Say I have compact Riemann surfaces $X$, $Y$. Is there necessarily a Riemann surface $Z$ which maps holomorphically onto both $X$, $Y$?

Here is some construction. $X$ and $Y$ are smooth projective algebraic complex curves. So the complex surface $X \times Y$ is projective (e.g. by Segre embedding) and so admits a very ample line bundle $L$. By Bertini theorem, the vanishing locus of a general section of $L$ is a smooth projective complex curve $Z$ (so a compact Riemann surface) in $X \times Y$. The composition of the inclusion of $Z$ in $X \times Y$ with the projection on $X$ (or $Y$) is not constant: if it were constant, $Z$ would be contained in some $Y$ fiber, having zero intersection with a generic $Y$ fiber, and contradicting ampleness of $L$.

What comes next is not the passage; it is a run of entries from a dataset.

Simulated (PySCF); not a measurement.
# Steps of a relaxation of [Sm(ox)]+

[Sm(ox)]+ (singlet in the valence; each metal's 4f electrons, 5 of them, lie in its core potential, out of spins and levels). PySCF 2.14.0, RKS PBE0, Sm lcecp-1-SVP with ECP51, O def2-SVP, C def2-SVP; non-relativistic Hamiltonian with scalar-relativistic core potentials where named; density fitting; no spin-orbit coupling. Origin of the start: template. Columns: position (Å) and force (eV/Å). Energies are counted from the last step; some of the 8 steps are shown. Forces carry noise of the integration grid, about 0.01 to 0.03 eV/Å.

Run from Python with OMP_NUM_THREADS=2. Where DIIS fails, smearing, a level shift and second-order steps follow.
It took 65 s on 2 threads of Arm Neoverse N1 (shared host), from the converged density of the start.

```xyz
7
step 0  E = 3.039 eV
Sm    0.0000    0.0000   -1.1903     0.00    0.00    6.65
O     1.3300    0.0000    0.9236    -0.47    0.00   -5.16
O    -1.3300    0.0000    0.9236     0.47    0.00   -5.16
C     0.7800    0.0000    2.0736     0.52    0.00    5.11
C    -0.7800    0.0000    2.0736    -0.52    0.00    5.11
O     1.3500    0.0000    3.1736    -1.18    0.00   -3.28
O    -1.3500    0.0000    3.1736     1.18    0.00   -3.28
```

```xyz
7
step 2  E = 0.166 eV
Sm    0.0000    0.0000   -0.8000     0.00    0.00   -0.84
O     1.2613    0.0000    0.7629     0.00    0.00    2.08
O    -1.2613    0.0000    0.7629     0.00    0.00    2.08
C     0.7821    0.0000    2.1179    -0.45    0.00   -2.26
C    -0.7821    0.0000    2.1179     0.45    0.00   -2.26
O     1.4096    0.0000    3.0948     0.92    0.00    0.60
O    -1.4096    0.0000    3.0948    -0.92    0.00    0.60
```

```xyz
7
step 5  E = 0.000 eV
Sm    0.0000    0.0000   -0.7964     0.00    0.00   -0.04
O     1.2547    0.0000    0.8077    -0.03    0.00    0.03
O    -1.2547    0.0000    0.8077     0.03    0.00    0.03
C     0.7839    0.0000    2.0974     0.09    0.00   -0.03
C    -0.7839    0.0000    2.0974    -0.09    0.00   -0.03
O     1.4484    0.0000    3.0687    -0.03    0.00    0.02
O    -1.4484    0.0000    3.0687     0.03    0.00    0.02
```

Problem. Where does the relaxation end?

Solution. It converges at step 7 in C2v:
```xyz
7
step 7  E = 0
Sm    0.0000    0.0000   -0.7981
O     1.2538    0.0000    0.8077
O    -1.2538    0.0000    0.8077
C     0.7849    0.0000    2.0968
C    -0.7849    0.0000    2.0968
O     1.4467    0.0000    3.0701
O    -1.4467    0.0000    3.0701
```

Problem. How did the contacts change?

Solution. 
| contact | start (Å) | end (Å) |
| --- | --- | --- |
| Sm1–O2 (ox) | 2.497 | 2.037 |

Choose non-constant meromorphic functions $f:X\to \mathbb P^1$ and $g:Y\to \mathbb P^1$ and denote by $Z$ the normalization of the fiber product $X\times_{\mathbb P^1} Y=\{(x,y)\in X\times Y; f(x)=g(y)\}$. It comes equipped with two maps $\tilde f:Z\to X$ and $\tilde g:Z\to Y$ such that the following diagramm commutes

$\require{AMScd}$ \begin{CD} Z @>{\tilde f} >> X\\ @V {\tilde g} V V @VV f V\\ Y @>>{ g}> \mathbb P^1 \end{CD}

Note that $Z$ may be disconnected, but the restriction of $\tilde f$ and $\tilde g$ to any of its connected components are surjective (because the fibers of those two maps are finite).